Serves: 1
Prep time: 20 minutes
Asparagus | 1 bunch |
Broccolini | 1/2 bunch |
Free Range Eggs | 2 |
Panko Bread Crumbs | 1 tbsp |
Finely Cut Chives | |
White Vinegar | 20 mL |
Hollandaise Sauce | 50 mL |
Method
- Prep the asparagus by bending asparagus spears near the end to naturally break off the tough end. For an elegant presentation of the spears, use a vegetable peeler to peel off a very thin layer of the outer skin of the lower 2-3 inches of the asparagus spears.
- Repeat process for broccolini.
- Prepare a large, shallow pan (with a lid) with 1/2 inch of water and a steamer rack. Bring the water in your steaming pan to the boil and place the vegetables on the steaming rack. Cover and steam for 3-5 minutes (depending on the thickness of the spears), until tender, but still a little crisp.
- Toast the panko crumbs in a dry pan until light brown.

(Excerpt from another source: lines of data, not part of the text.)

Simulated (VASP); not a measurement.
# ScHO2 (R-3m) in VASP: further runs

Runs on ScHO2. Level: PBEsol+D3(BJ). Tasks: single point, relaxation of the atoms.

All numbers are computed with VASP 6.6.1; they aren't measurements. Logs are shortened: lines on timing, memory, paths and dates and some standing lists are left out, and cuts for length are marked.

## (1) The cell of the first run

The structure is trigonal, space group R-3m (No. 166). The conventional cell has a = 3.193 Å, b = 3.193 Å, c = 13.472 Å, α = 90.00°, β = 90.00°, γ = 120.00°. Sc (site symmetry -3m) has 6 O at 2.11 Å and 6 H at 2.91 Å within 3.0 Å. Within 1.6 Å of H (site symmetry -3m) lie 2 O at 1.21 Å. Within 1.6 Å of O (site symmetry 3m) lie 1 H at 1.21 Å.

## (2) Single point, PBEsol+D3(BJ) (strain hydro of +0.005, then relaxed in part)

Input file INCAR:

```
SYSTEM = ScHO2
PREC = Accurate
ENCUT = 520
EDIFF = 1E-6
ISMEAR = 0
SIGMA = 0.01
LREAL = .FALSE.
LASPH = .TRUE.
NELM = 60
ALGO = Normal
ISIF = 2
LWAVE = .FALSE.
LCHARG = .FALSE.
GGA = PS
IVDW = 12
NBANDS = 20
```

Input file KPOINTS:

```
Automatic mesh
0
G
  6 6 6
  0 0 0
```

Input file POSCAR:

- Add 1L water to a small pot and bring to a bare simmer with 20mL white vinegar. Swirl water and crack the eggs into the middle of water. Simmer gently for 3 minutes before draining on paper.
- To serve, plate the asparagus and broccolini. Place poached eggs on top and drizzle with the Birch & Waite Hollandaise Sauce. Finish by sprinkling with the toasted panko crumbs and finely cut chives.